LeelaChessZero / lc0

The rewritten engine, originally for tensorflow. Now all other backends have been ported here.
GNU General Public License v3.0
2.39k stars 525 forks source link

implement bayesian optimization for parameter tuning #793

Closed wakamex closed 4 years ago

wakamex commented 5 years ago

we already have difficulty tuning existing parameters (as in pr #755), with several new ones just introduced (pr #750), and at least another waiting in pr #791

deepmind and others had success with bayesian optimization for efficient tuning of large numbers of parameters. deepmind optimised between 3 and 8 (deepmind paper)

applied to SF it approximated major piece value (4 params) in less than 10 mins, to only 14 less elo, LOS 25%, see discussion

it seems this could be easily applied to lc0, including upcoming PRs. i'll try to get something working using the linked resources. would be great if anyone else wants to try or share their results.

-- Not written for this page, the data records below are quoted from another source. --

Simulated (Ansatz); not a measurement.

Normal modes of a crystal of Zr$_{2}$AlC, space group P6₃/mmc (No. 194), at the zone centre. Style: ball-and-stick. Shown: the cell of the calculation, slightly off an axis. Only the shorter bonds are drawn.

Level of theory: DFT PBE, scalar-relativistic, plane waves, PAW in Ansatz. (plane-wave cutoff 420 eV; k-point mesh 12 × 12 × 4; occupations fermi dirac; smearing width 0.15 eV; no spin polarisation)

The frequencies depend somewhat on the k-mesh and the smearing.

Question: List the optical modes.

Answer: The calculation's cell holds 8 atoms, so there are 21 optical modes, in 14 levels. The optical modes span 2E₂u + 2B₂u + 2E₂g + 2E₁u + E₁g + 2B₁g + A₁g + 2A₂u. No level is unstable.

it also seems possible to me to even distribute trials through the client, centralising results on the server to determine tuned values, and distribute further trials for evaluation, if any. though I know nothing about how the client/server works, and it seems you can get good results locally as well.

however deepmind seems confident tuning greatly improved training, not just match play, by applying it between subsequent versions. from the paper (my emphasis):

3.2 Task 2: Tuning fast AlphaGo players for data generation We generated training datasets for the policy and value networks by running self-play games with a very short search time, e.g., 0.25 seconds in contrast to the regular search time. The improvement of AlphaGo over various versions depended on the quality of these datasets. Therefore, it was crucial for the fast players for data generation to be as strong as possible. Under this special time setting, the optimal hyper-parameters values were very different, making manual tuning prohibitive without proper prior knowledge. Tuning the different versions of the fast players resulted in Elo gains of 300, 285, 145, and 129 for four key versions of these players.

initial dicussion on leela-zero leela-zero further discussion on fishcooking: fishcooking

jhorthos commented 5 years ago

this is a good idea and i will try to educate myself on what is involved in efficient tuning. we already know of one obvious thing, which is to reduce or eliminate temperature. so far i have used CLOP one by one for some parameters and I can say with some confidence that if we stick with Fpu absolute, -0.7 is a better setting than -1.0.

fischerandom commented 5 years ago

https://github.com/fmfn/BayesianOptimization

Naphthalin commented 4 years ago

currently @kiudee is using his library with a slightly more advanced technique than this for parameter tuning, so we are already doing this -- maybe add some documentation on the process or at least linking to @kiudee's repo?

mooskagh commented 4 years ago

I think that's implemented by @kiudee. Documenting it is probably out of scope of this issue, although it's a good idea.